We’re told that the latest catastrophe bond to be sponsored by Hannover Re, the $100 million aggregate retrocession deal 3264 Re Ltd. (Series 2022-1), has now been priced and the coupon has fixed at the top-end of the already revised upwards guidance.
It’s the latest sign of ILS investors reaching a floor on pricing for aggregate and certain other catastrophe bond deals, with a number of issues pricing up in recent days.
This is quite different to the general trend towards upsizing of cat bonds, while pricing down, that had been seen across most of the third and fourth-quarter issuance of 2021.
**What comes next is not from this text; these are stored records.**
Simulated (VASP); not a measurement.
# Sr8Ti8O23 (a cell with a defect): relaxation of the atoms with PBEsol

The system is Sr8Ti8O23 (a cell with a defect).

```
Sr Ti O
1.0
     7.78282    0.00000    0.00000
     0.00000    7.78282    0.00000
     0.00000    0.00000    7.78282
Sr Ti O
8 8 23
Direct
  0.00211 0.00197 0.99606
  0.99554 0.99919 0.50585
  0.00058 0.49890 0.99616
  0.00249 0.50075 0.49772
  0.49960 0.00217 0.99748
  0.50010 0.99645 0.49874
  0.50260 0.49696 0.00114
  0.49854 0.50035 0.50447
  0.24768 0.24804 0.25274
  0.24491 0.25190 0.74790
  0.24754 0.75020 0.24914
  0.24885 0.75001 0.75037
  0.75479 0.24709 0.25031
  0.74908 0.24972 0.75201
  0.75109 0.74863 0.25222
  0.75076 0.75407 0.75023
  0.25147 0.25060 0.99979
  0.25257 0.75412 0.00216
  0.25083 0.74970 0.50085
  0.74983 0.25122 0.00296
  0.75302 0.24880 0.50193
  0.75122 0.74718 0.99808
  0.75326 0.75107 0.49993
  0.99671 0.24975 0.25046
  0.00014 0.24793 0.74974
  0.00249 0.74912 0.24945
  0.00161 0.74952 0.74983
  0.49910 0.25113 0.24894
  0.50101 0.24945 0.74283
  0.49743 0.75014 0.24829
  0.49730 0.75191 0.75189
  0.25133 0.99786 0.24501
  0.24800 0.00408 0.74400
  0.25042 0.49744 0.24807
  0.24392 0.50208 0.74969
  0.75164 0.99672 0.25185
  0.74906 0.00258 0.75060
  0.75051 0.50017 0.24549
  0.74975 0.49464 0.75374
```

The market has clearly reacted to recent catastrophe losses, as well as the additional challenges now posed by the recent tornadoes and to the fact traditional reinsurance and retrocession renewals are both late and proving challenging to close on. Which has perhaps driven some additional determination to hold-the-line on pricing among cat bond funds and investors.
Hannover Re returned to the catastrophe bond market just over ten days ago with what will be the second catastrophe bond from the reinsurance firm’s Bermuda special purpose insurance vehicle 3264 Re Ltd.
The issuance was $100 million from the start and that didn’t change during the marketing of this cat bond deal, so Hannover Re is set to secure the targeted minimum collateralized retrocessional reinsurance it had been seeking.
The $100 million tranche of notes that 3264 Re Ltd. will issue are now set to provide Hannover Re with a multi-year source of annual aggregate retro reinsurance.
The cat bond covers a particularly wide range of perils, including losses from U.S. named storms, thunderstorms, wildfires and winter storms, as well as U.S. & Canada earthquakes, European windstorms, Caribbean earthquakes, Japan typhoons and earthquakes, Italy earthquakes, Turkey earthquakes, Australian cyclones and earthquakes, and New Zealand earthquakes.
It’s one of the most wide-ranging, global peak peril cat bond issues ever seen and designed to provide Hannover Re with broad aggregate retro protection, across a roughly three year term to January 2025.
The $100 million tranche of Class A notes have an initial attachment probability of 14.27% and an expected loss of 7.95%.
They were first offered to cat bond investors with price guidance in a range from 17.5% to 18.5%.
But, as we explained yesterday, that guidance was narrowed and lifted to above that initial range, with the coupon subsequently offered to investors at between 18.5% and 19%.
Now, sources have told us that the $100 million of notes issued by 3264 Re Ltd. will come with a 19% coupon, so right at the top-end of the already revised upwards range.
It’s actually only a 5% increase in price from the initial guidance mid-point, but for a higher coupon deal this is a reasonable uplift.
As we said, this will be a reaction to the way retro reinsurance markets are at this time, especially for aggregate covers.
But there is likely also an element of ensuring investors feel compensated for taking on a particularly wide-range of peril exposures with this cat bond deal, as the worldwide, all peak peril nature of the cover is less familiar still in the cat bond market, while some of the covered perils are also less well-modelled.
But this is a positive result for Hannover Re, which has secured broad almost all-peak perils retrocession from the capital markets with this deal, which should be positive for it tapping the ILS market for future broad retro covers as well.
The kind of broad retro coverage this cat bond will offer is far more useful to a major global reinsurer like Hannover Re than the more typical worldwide multi-peril deals that used to largely only feature US wind/quake, Euro wind and Japan wind/quake.
Being able to secure an aggregate retro cover from the cat bond market that covers almost all of the global peak catastrophe perils is a far more useful product and one that fits more neatly alongside the rest of a reinsurers’ retro tower.
However, when you look at this cat bond’s pricing, alongside other recent deals that have also seen upwards movement in their coupons, it is also clear the cat bond market believes a pricing floor has been reached (for some risks and coverage structures).